Blush in the Nude
by Miriam Schulman, @schulmanArt
|Edgar Degas, La Toilette (1884-86) Private Collection|
Although Degas is best known for his frothy depictions of ballet dancers, the exhibition at the Museum of Fine Arts in Boston offers a rare survey of the more PG-13 and R rated artworks in his oeuvre. The academic study of the nude figure was necessary for Degas to draw his realistic ballet dancers; however, this collection of art, which largely remained within the artist's own private collection, shows examples of brothel scenes, pornographic depictions of prostitutes with their clients as well as the more demure bathers.
|Degas and the Nude thru Feb. 5, 2012|
at the Museum of Fine Arts in Boston
The brothel scenes are done in an intimate size as monotypes. These small works are beautifully framed and quite erotic showing both prostitutes with their clients as well as enjoying each other without them.

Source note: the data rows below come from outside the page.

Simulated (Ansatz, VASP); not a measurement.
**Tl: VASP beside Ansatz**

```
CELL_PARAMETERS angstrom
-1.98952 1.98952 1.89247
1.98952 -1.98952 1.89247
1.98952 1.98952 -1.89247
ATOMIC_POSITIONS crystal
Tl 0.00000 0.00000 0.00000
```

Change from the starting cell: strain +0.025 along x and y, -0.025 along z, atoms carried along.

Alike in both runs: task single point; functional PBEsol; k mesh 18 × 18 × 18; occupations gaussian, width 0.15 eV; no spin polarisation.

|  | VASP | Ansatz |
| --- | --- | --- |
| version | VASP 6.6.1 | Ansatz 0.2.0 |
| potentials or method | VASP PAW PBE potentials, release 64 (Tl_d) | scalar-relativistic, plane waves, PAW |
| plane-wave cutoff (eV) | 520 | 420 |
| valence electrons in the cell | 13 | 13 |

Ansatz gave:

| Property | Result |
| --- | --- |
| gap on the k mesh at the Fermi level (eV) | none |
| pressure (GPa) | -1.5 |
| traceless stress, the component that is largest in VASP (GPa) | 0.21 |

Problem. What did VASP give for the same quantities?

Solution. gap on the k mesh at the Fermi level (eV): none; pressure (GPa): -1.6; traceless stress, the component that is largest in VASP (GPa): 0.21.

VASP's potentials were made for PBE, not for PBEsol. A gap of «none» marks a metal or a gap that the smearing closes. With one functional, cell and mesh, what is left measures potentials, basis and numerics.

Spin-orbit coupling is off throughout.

|Two Bathers on the Grass, about 1895|
Edgar Degas (French, 1834–1917)
*Paris, Musée d'Orsay
Many of the dancer paintings we are familiar with were created from live nude models. Degas added the tutus later. His work with the nude continues throughout his life largely unexhibited and unexamined. The influence of modern masters, Matisse and Picasso, can be seen in these later works. In the end, Degas loses all pretense of depicting women in modern life and showing his nude women in a realistic scenes, such as bathing, and shows the nude women on abstract color planes.